Aware that many of its members are finding it increasingly difficult to obtain public liability protection for their operations, the Australian Amusement, Leisure and Recreation Association (AALARA) is looking to create an industry Discretionary Mutual Fund.
Noting in a recent communication that “many operators (are) being refused cover entirely” it advises “AALARA believes this situation is only going to get worse in the future and proposes (an) alternative model.”
With DMFs offering ‘discretionary cover’, an insurance-like product that may involve an obligation on the DMF to consider meeting a claim, the Association is looking to work in conjunction with an Australian Financial Services Licence Holder to commence an industry DMF, which, it says “would be owned by the members, run by the members, for the benefit of all members”.
With plans well advanced, AALARA has been seeking member feedback on the proposal.

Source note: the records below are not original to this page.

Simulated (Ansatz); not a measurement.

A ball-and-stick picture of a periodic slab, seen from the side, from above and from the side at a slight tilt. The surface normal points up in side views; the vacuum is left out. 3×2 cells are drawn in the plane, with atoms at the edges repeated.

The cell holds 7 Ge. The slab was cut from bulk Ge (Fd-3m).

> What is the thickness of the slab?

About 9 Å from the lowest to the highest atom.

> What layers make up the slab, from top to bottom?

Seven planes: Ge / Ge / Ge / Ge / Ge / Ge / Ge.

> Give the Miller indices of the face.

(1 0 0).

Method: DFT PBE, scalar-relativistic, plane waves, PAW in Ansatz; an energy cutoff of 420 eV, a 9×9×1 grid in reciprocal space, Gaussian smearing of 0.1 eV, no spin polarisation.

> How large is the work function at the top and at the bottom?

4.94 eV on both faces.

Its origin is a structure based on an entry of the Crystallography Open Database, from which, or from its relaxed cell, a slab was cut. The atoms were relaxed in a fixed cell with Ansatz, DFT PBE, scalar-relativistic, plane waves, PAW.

AALARA cites the benefits of a DMF as including:
• Any surplus can be returned to members in the form of lower premiums, not shareholders
• Group buying leverage
• Tax savings
• Opportunity to fight claims that can harm the industry
• Being a longterm solution for the future of the industry
• Members will still receive a Public Liability Certificate of Currency to satisfy councils and show societies
AALARA Conference 2021
AALARA has advised that its 2021 conference will take place at the Sea World Resort Conference Centre from 17th to 19th May next year.